I always feel like ski lifts are cheating.
The prize of that view, that feeling that you are a giant, that in fact you might be a god, and the entire world stretches out before you, the snowy mountainside falling away beneath you and the solemnity of those dwindling pines at the treeline… I feel like these things should be earned. Perhaps these beauties should be more rarefied, the sole domain of those willing to struggle endlessly upward to attain them.

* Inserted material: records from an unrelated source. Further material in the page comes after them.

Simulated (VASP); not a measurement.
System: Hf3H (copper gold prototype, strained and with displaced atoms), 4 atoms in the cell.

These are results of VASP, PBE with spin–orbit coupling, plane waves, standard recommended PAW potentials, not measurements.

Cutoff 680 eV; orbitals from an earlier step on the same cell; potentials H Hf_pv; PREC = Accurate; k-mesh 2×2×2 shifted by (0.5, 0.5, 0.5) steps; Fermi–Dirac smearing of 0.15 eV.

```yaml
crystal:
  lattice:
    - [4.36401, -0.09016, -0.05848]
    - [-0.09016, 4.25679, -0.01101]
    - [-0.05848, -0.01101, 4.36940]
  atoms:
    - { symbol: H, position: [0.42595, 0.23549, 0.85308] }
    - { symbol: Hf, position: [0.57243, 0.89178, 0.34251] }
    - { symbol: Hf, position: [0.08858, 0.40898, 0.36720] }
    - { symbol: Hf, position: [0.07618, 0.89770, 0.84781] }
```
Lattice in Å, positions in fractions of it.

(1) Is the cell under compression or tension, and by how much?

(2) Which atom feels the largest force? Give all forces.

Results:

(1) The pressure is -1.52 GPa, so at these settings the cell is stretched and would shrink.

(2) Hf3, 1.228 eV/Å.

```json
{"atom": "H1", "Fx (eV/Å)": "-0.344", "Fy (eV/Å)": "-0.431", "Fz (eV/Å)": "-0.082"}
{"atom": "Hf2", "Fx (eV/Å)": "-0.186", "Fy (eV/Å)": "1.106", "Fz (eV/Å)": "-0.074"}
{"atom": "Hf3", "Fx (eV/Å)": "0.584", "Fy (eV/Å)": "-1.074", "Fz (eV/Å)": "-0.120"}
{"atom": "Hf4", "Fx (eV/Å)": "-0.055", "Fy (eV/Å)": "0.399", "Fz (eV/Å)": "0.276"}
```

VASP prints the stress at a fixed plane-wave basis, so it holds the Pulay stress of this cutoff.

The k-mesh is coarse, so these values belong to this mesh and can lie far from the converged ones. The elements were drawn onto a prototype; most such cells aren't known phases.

But here, in Breckenridge, I stand strapped into a pair of long, slender planks comprised of wood, carbon fiber, epoxy, polyethylene, plastic, steel and wax. I glide across groomed, domesticated snow (some of it probably man-made) with hundreds of other “outdoor enthusiasts”, queuing up in orderly lines for the ski lift. Jovial teenage boys scan the breast pocket of my jacket with a device that then produces the sort of fake laser noise you might hear in a 1980s sci-fi film, or maybe Star Trek. We all scoot along slowly and awkwardly (skis are meant for going fast, not slow), sort of like cattle in a pen, toward a row of electronic gates that open and close rhythmically. As my row of six skiers bursts through the gates and shuffles toward the loading line, the attendant delivers an oft-practiced speech about holding your poles up, looking behind you, grabbing the back of the lift chair…
And then we are aloft, riding effortlessly up the mountainside. Treetops are beside us, skiers zip beneath us, and the valley stretches out behind us. The multitude of Rocky Mountain peaks rise regally above us, and we are carried toward them with no effort. We will be delivered near their summit after several consecutive conveyances, free to drink in the view, to marvel at our own great heights, and to then careen down the manicured slopes at unsettling speeds, covering miles in minutes, only to queue up and do it again.
It just doesn’t seem fair to the mountain.
Here is this majestic thing, this giant of stone that took millennia to rise from the bowels of the earth and who guards its secrets with avalanches and crevasses and dangerously low oxygen levels. Here is this opportunity to test our mettle, to pit ourselves against ice and snow, fatigue and hypothermia, to revel in our strength when we conquer the summit, when we earn that view, that solitude, that freedom.
Don’t get me wrong. I am no mountaineer. I detest being cold (which is any time it is below 60 degrees outside), and I abhor walking uphill for any length of time. These two traits effectively preclude me from mountaineering, despite my proclivity for rock climbing (for the record, these are very different endeavors) and the occasional sufferfest up a fourteener. But I am a mountain girl, and I do enjoy the view. I just wonder if it might be a little bit sweeter if I had to work a little harder for it.